Here also, under Ummayed rule (AD 756-852) the domestic stability supported a flowering of art and architecture, mathematics, and philosophy. God’s Crucible: Islam and the Making of Europe is David Levering Lewis’s chronicle of the wildfire spread of this new religion with its proselytizing imperative to convert or conquer its enemies.
Determined to extend their influence, the Muslims attempted to annex territories under Frankish rule. Over the years along this Spanish-French border, Christians and Muslims repeatedly clashed in what became an identity-forming conflict for the Franks.
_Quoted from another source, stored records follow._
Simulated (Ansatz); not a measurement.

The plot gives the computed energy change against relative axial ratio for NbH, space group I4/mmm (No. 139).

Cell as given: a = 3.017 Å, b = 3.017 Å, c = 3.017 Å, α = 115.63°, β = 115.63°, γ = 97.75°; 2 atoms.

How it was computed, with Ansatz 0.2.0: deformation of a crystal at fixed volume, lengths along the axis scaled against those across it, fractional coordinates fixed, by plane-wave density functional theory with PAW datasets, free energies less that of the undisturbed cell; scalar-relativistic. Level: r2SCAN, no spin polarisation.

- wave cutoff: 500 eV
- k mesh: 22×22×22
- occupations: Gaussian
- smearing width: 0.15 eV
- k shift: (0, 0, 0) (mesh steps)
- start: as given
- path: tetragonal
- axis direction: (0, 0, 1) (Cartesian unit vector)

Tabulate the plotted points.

Hitherto, the Franks, like other groups living in Europe, had little sense of national identity, nor was there any concept of a single European identity. Now, through these martial encounters, they and others loyal to Christianity and the pope, began to define themselves as “Christendom.”

This period of peace and war is Lewis’s primary focus. He examines military clashes such as the AD 732 battle in which the Christians repelled the Muslims at Poitiers and the fatal rear-guard action in 788 AD in which Christian warriors were lost. (The latter was enshrined in the 11th-century French epic, “The Song of Roland.”)

Such conflicts, Lewis argues, were hugely detrimental to Christian society. They must be seen, he writes, “as greatly contributing to the creation of an economically retarded, balkanized, fratricidal Europe that, in defining itself in opposition to Islam, made virtues out of persecution, cultural particularism, and hereditary aristocracy.”

Unflattering view of Christendom
Lewis is careful to edit the facts to suit his theory. His vision of early Islam is sanitized and utopian, a religion of compassionate solidarity, without reference to race, status, or sex. His version of the Islamic conquest of North Africa and Spain is almost wholly lacking in bloodshed and barely mentions the slaughter and enslavement of the vanquished – although he does reassure readers that Muslims were not permitted to enslave fellow Muslims.